When I was old enough to have a school locker, they were used to hold books. Maybe a photo or two, held on with magnets or Scotch tape. And we had to walk uphill, in the snow, everyday, just to reach our locker, so no one spent much time decorating it.
Fast forward to today and there are lockers at my son’s middle school that are better decorated than my bedroom! I say, “Good for you.” I’m all for expressing yourself and making your locker something other than a pit of old papers and squished sandwiches.
So far, the only “extras” our son wants in his locker are a shelf (his locker has none) and a mirror (and he’s not even sure why he wants that, but he saw it in an ad and figured he needed it). While shopping for these luxuries, I saw this:
Oh my stars! Is that a chandelier in the locker on the right?* And wallpaper (removable). And adorable organizers, that are also practical – those I would buy. Then there are the locker rugs. I see pink on the left and a zebra pattern on the right, but should tell you there are soooooo many more choices (who knew lockers got chilly?).

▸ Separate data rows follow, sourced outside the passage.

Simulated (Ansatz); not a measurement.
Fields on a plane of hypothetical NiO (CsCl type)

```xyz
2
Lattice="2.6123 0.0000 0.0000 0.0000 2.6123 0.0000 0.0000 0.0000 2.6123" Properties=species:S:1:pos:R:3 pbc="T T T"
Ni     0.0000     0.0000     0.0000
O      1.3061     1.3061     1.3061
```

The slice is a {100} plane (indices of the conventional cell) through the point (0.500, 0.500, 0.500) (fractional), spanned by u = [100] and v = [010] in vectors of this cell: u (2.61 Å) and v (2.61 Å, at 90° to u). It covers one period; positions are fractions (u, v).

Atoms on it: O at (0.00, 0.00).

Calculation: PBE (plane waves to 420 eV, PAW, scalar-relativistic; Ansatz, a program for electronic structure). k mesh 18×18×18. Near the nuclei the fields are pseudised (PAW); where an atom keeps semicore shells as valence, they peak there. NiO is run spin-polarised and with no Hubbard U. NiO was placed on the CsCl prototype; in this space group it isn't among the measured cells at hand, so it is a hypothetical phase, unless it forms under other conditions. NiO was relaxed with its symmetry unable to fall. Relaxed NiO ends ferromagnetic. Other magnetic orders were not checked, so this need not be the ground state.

I did discover patterns and project ideas for making your own locker rug – weaving, knitting, macrame, even hook rug kits – those are something I could get behind. Again, I’m all for self-expression. But $10 or more for a locker rug?
Well, it just so happens that Good Garbage is cleaning out its remaining carpet remnants to make room for new remnants that will be donated his fall. So, I’ve been busily brainstorming what could be made from these plush little squares. Coasters? Barbie area rugs? Cushions for the inside of a gift box? Or how about a one-of-a-kind locker rug?
I used some good, strong cardboard as my base – left over from a book of fabric remnants. I cut it to 10.5″(w) x 10.5″(d) for our 11″ x 11″ middle school lockers. Then I wrapped the edges with Washi tape, to cover the raw edge left after cutting and to make all the edges look the same.
After that, it was just a matter of gluing the carpet samples to my base. I used a glue gun, but a strong craft glue or double-sided tape would work, too. And I mixed in some larger carpet samples I got at Home Depot years ago, because who wants uniform?
If you prefer a more finished look, you could add piping in between the pieces and around the outside edge, to fill the gaps and cover any flaws. If you don’t have a locker, you could make one of these for the cabinet under your sink or a drawer liner or the place where your pet’s food and water bowls sit or any number of spaces in your home.
Now it’s your turn to brainstorm: what would you make with carpet samples?